ISRAEL: Author fails to make it to Lebanon, but lawmakers are on their way to Libya
Poor Ala Hlehel. The Arab author from Israel never did make it to Beirut to take part in the literary festival and receive his award. After clearing the Israeli hurdle, he tripped over the Lebanese one and before bureaucracy there could figure out what to do with the would-be visitor and his Israeli passport, the festival came and went -- and Hlehel remained in-waiting in London with his disappointment, ash cloud and all.
Now, other Israeli citizens are headed for a surprise destination in the region.
An Arab delegation from Israel is going to Libya this weekend, the daily Maariv reported (in Hebrew) Wednesday. The group of 30 prominent public figures Israel's Arab citizens -- lawmakers, writers, journalists and others -- will meet with Libyan leader Moammar Kadafi. Boarding the plane to Amman on Saturday, legislator Ahmad Tibi called the visit "historic" and said their meeting with Kadafi was important.
Legislator Jamal Zahalkah told Israeli media that the first thing Kadafi did as chairman of the Arab summit was to invite them to Libya and that they welcome this.

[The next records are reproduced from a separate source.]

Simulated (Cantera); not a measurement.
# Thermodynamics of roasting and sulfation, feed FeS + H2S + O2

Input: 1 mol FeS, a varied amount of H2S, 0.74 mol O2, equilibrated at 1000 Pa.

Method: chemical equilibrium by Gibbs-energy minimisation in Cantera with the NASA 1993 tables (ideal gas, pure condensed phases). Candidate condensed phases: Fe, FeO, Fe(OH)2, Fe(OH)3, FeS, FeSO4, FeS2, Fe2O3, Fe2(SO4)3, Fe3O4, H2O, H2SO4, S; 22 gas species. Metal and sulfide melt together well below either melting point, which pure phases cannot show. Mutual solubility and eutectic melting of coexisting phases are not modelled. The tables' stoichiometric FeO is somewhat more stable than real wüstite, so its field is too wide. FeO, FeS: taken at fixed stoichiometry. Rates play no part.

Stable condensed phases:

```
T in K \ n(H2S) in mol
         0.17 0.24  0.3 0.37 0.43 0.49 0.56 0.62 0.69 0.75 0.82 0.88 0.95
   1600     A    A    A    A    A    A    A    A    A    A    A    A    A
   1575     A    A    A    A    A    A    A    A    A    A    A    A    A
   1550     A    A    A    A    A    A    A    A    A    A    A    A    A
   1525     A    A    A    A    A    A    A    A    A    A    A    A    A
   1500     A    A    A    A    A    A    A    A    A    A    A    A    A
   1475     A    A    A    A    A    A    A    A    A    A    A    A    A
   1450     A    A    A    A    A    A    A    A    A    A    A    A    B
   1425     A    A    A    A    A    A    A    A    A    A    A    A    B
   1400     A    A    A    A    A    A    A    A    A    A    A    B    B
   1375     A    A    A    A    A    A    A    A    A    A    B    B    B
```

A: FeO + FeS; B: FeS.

"We want the gates of the Arab world to be open to us, regardless of such or other political agreements," Zahalkah said. Until now, "the Arab League ignored us," he said, adding that it was important for Arabs from Israel to maintain ties with the Arab countries in all areas of life, including culture, education and religion. He describes the detachment of Arab Israelis as living in a "double ghetto."
Kadafi's idea of 'Isratine,' a single Israeli-Palestinian state, was widely sniffed at. But lawmaker and delegation-member Taleb el Sana says that thanks to the Israeli government's policy on settlements, "the two state solution is no longer relevant" and that the only practical solution remaining is a single state for all.
News of the trip to Libya raised a few eyebrows among the legislators' Jewish colleagues. Parliament speaker Rubi Rivlin said that to the best of his knowledge, Israel and Libya were not in a state of war and that there was no reason the lawmakers shouldn't go so long as they are doing their job loyally. But Arieh Eldad said he hopes the delegation stays in Libya. "Under the patronage of the enlightened, progressive and egalitarian Kadafi, they can work to realize their political intent -- destroying Israel as a Jewish, democratic state," the lawmaker told the Maariv this week.